French Style Chicken Tenders Rolled in Plain Breadcrumbs – Seasoned with Parsley & Thyme – and Cooked in Red Wine

A quick meal with only the rolling in breadcrumbs actually taking any time. . .a favorite of ours. . .

For 2:

–3 chicken tenderloins (room temperature)

–plain breadcrumbs (one-third cup)

–parsley (dried, 1 teaspoon)

–thyme (dried, 1 teaspoon)

–red wine (one-eighth cup)

–salt and pepper to taste

–extra virgin olive oil to taste

1 – Place the chicken in a plastic bag. Season with salt, pepper, and olive oil. Take care that all chicken is coated in oil. Then pour in the breadcrumbs. Shake well.

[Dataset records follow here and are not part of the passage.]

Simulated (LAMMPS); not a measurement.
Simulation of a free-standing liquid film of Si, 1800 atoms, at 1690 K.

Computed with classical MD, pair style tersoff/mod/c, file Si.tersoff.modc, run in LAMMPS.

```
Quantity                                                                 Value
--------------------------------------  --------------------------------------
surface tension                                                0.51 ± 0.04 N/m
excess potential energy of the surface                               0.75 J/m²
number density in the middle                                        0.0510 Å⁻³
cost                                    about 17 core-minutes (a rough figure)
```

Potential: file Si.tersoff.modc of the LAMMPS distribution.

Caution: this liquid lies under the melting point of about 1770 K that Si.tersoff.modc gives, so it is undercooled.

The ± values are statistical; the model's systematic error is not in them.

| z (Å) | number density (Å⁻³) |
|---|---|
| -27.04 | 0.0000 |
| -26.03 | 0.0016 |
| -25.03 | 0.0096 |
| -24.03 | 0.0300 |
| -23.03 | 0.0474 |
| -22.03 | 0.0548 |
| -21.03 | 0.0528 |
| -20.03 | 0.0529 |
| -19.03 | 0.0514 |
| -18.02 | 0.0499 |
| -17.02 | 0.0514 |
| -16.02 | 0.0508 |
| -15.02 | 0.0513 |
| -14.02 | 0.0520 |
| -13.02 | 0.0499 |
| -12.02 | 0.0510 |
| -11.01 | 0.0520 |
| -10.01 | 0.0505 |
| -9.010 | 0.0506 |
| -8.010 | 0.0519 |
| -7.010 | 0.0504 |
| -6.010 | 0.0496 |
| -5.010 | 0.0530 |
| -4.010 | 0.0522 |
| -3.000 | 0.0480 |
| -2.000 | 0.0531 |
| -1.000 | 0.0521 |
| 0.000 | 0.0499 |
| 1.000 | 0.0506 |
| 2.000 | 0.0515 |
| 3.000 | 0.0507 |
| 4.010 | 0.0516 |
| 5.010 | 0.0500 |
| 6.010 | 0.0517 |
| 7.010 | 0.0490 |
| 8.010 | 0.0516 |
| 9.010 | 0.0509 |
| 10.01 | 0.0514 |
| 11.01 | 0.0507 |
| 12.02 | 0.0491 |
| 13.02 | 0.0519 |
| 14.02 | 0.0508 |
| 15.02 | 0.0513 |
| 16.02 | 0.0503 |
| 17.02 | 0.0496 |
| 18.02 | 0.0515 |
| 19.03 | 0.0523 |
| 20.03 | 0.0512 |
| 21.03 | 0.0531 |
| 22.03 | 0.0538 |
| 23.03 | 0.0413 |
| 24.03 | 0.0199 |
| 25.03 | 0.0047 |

2 – Place the breaded chicken tenders in a covered baking dish. Sprinkle parsley and thyme on top. Pour in the red wine. Finish with a few drops of extra virgin olive oil.

3 – Microwave on high for 4 minutes and 20 seconds. When finished, test the center piece for doneness. If not cooked, return to the microwave for 1 minute more.

4 – Serve the chicken hot. The red wine will have been absorbed by the breaded chicken.

–chicken adapted from the Microwave French Cookbook.